Apart from the removed features, the garish graphics, the bland city, the poor plot development, the lack of character motivation, and the lack of reason to explore... I think one of the main reasons I thought Saints Row: The Third and Saints Row IV were poor sequels is the missing time between the games.
We've had discussions in the Saints Row Wiki Chat regarding how much better Saints Row IV would have been if the prologue hadn't been so rushed and we'd gotten to take part more of the backstory, but I'd never considered it in the context of why I didn't like the game very much.
In Saints Row 2, you have been in a coma for *cough* years, so it's perfectly explained why you're out of the loop while the world has changed so much without you. The first mission makes sense, and the entire game has a purpose: retake the city.
After having controlled, or at least witnessed, Playa's every waking moment for the first 2 games, there is a jarring disconnect in The Third.
In Saints Row: The Third, exactly what you've been up to during those *cough* years is never really explained, apart from selling out. We got hints of what Pierce and Shaundi were up to, but not Gat and Playa. This first mission makes no sense, and I spent the entire game asking "Why am I doing this again?".
- Better storyline: The Saints are already broke due to reckless spending, and try to rob a bank in an unfamiliar city, and Loren takes control of the bankrupt Saints/Ultor group as payback. (Explaining why the Saints don't already own all Planet Saints stores.)
Saints Row IV is even worse, given that there is 5 years between the first mission and the next.
- It would have made more sense if it began without explanation in Pleasantville, with the missing time was handwaved by "aliens". Having Playa become President is a completely gratuitous and unnecessary plot point: Zinyak abducted Gat just for being a badass, so it stands to reason he would also abduct Playa for the same reason.
This 5 years, btw, is the first time the amount of time which has passed has ever been mentioned in game. But we still don't know the amount of time between Three Way and Zero Saints Thirty. Clearly at least several months, possibly several years, given Matt Miller's aging.
Saints Row and Saints Row 2 were all about the journey. Saints Row: The Third and Saints Row IV skip large portions of the journey.
- Saints Row doesn't explain backstory, but it's a very different thing: you're a nobody, and what you've been up to before considering the services of a prostitute at the wrong time and wrong place do not matter at all to the plot of the game. We are shown exactly why you are in the situation you are in.
- What you've been up to, and why, before Saints Row 2 is explained very neatly.
- What you've been up to, and why, before Saints Row: The Third and Saints Row IV are essential to the plot, and poorly explained.
I'm not saying handwaving several years in story telling is a bad thing. I love Star Wars (Orig Trig), and that has years between each instalment. "Several years pass, and now they're on an ice planet" is fine: the theme, goals, feeling, and motivations of the character remain consistent.
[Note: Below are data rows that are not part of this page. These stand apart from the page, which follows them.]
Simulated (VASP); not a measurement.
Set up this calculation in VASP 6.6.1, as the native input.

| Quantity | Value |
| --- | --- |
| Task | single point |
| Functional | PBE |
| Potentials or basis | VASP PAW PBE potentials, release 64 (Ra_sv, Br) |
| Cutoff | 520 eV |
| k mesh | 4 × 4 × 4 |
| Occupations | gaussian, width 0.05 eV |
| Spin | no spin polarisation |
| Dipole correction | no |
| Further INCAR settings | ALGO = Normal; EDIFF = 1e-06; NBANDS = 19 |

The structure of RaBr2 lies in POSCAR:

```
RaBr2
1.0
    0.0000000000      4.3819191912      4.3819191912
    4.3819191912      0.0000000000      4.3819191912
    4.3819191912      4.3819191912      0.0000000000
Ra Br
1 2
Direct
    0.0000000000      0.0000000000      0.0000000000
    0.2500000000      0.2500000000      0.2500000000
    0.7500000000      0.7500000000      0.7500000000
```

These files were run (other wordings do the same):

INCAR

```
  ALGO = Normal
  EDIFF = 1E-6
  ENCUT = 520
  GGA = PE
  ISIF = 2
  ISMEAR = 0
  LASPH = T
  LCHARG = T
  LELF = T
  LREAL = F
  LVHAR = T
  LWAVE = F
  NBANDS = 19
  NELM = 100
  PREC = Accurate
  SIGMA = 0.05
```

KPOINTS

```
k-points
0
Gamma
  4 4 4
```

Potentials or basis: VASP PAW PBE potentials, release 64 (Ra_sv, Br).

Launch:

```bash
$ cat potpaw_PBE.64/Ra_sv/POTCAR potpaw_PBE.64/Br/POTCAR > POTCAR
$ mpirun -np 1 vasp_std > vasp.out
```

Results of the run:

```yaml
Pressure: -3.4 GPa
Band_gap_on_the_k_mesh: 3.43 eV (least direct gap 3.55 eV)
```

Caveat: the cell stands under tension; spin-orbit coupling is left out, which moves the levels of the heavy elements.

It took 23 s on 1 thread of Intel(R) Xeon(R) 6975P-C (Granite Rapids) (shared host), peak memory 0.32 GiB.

I'm saying that handwaving "Several years pass and now they're sellouts robbing a bank for poorly explained reasons" and "Several years pass and now they're the government despite how unlikely that is" massively changes the tone and feeling of the series: making them poor sequels.
But this is just one of the many reasons.
Of course, the changes between Saints Row 2 and Saints Row: The Third wasn't quite as disappointing as the change between GTA:SA and GTAIV, or the disappointment of Bioshock after System Shock 2. If I could find a game more like Saints Row 2 than Saints Row: The Third, then I'd love to play it.